Re: [libvirt] [PATCH] qemu: call drive_unplug in DetachPciDiskDevice

21 Oct 2010

      * Ryan Harper <ryanh@us.ibm.com> [2010-10-21 12:43]:
...
* Daniel P. Berrange <berrange@redhat.com> [2010-10-21 12:10]:
...
On Thu, Oct 21, 2010 at 11:53:29AM -0500, Ryan Harper wrote:
...
* Daniel P. Berrange <berrange@redhat.com> [2010-10-21 11:46]:
...
On Thu, Oct 21, 2010 at 08:50:35AM -0500, Ryan Harper wrote:
...
Currently libvirt doesn't confirm whether the guest has responded to the
disk removal request.  In some cases this can leave the guest with
continued access to the device while the mgmt layer believes that it has
been removed.  With a recent qemu monitor command[1] we can
deterministically revoke a guests access to the disk (on the QEMU side)
to ensure no futher access is permitted.
This patch adds support for the drive_unplug() command and introduces it
in the disk removal paths.  There is some discussion to be had about how
to handle the case where the guest is running in a QEMU without this
command (and the fact that we currently don't have a way of detecting
what monitor commands are available).
Basically we try to run the command and then catch the failure.
For QMP, we can check for a error with a class of 'CommandNotFound',
For HMP, QEMU will print 'unknown command' in the reply.
Neither is ideal, since neither is a guarenteed part of the monitor
interface, but it is all we have to go on, and ensure other critical
errors will still be treated as fatal by libvirt.
Yeah, this sorta already works without explictly catching the error
(unless you want to display a different message at caller level than
command not found).
This would cause the hot-unplug operation to completely terminate
though, whereas we want it to carry on, if the command is not
present. If we get a command-not-found, then we should syslog a 
warning, and then return '0' (ie success) to the caller of
qemuMonitorDriveUnplug
Alternatively, return '+1' to the caller, and make the callers
check for '+1', syslog it and treat it as non-fatal. This is
closer to the approach we use for handling 'balloon device not
present' error when code runs the 'info balloon' method.
...
...
...
My current implementation assumes that if you don't have a QEMU with
this capability that we should fail the device removal.  This is a
strong statement around hotplug that isn't consistent with previous
releases so I'm open to other approachs, but given the potential data
leakage problem hot-remove can lead to without drive_unplug, I think
it's the right thing to do.
I don't think we can do this, since it obviously breaks every single
existing deployment out there. Users who have sVirt enabled will
have a level of protection from the data leakage, so I don't think
it is a severe problem.
Yeah, I was thinking we could re-work the logic to only completely fail
in the case where the command wasn't found/successful *and* we don't
have sVirt enabled.
I'm still wary of doing that because of the significant negative
impact on existing deployments out there, even in the case where
hotunplug would complete just fine. I think we'll just need to
syslog the potential issue and people can upgrade their QMEU if
they need the extra security
Thinking on this again; if we don't have a confirmation that the guest
has removed the pci device (independent of whether we've revoked access
to the underlying block device); then I really think we should fail the
device removal; at the very least we cannot update libvirt state to
indicate that the slot is free for re-assignment.
This is why I wanted to do a failure of the PciDiskRemove() as it
address this though it does block users in the case where the guest may
respond and running on a qemu without unplug support.

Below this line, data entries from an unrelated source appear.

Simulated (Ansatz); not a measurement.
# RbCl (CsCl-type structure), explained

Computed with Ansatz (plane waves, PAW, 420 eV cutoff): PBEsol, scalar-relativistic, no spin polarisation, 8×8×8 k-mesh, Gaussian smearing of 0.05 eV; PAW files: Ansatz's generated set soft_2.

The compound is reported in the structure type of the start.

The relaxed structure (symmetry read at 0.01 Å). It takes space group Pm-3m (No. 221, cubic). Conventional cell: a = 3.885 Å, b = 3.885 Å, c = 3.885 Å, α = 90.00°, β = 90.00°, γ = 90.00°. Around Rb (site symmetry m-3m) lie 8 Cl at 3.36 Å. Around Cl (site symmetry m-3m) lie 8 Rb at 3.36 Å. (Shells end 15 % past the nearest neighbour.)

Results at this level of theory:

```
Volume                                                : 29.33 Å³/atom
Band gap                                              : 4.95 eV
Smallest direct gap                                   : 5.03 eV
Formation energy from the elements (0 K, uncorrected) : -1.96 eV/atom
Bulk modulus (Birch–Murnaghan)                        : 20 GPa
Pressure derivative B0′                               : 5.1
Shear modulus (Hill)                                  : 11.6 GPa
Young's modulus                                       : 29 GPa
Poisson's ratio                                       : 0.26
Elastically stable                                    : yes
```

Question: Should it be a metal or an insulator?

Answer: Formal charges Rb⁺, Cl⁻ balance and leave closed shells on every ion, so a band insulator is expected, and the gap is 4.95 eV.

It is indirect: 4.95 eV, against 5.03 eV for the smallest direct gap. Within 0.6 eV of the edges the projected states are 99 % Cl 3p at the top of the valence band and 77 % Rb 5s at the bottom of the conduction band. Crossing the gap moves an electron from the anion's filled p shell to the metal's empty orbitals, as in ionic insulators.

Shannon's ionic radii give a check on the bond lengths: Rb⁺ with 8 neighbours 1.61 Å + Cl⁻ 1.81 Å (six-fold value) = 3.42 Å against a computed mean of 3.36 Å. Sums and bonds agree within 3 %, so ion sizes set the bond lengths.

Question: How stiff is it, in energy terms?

I wonder if we've unplugged the disk, the guest hasn't responded, but we
update the XML that it isn't present; we should fail subsequent adds to
the same slot in the guest in which case, we'd never find the case where
we'd be out-of-sync with the guest w.r.t different disks in the same
slot.  

-- 
Ryan Harper
Software Engineer; Linux Technology Center
IBM Corp., Austin, Tx
ryanh@us.ibm.com